Thursday, 23 February 2012

Udon vegetable stir fry

Ingredients are to the left as well as a lime and sesame oil. You can barely see the ginger, and the bottles are soy and oyster sauce.

Saute in this order:
sesame oil with ginger
onions
carrot
thyme (stripped from the stem) & cauliflour
red pepper, garlic, lime & bok choi
add sauces
udon noodles, with more oyster sauce on them.


This turned out ok, but was missing something. I put a bit of hot sauce on it but it was still only ok. Maybe a sweet element would work, but I'm loathe to add sugar to anything. It's why my jams always fail to gel. I ate some leftovers for lunch but it still didn't really do it for me. The bok choi was chewy and hard to eat. I'd separate the leaves or cut them in halves or quarters next time. Maybe mustard would have pulled it all together? The vegetables were at a well cooked for my taste but the flavour wasn't there. Suggestions in the comments please.

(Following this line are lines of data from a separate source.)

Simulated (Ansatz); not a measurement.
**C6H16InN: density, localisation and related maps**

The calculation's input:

*Update* I added a bit of orange zest and Arbol peppers to the leftovers. It was tastier than before and quite enjoyable. My beard liked it too, catching a rather large slice of carrot to save for later.

3 comments:

Joanne said...

Rice vinegar? Chili oil? Sake? Just throwing some ideas out there...

Sam Zen said...

Another friend recommended orange zest and possibly juice. I think that and more spice (chili oil perhaps) would have made it work. Sake couldn't hurt ;)

Joanne said...

More spice is always good. I'm a fan of spicy food.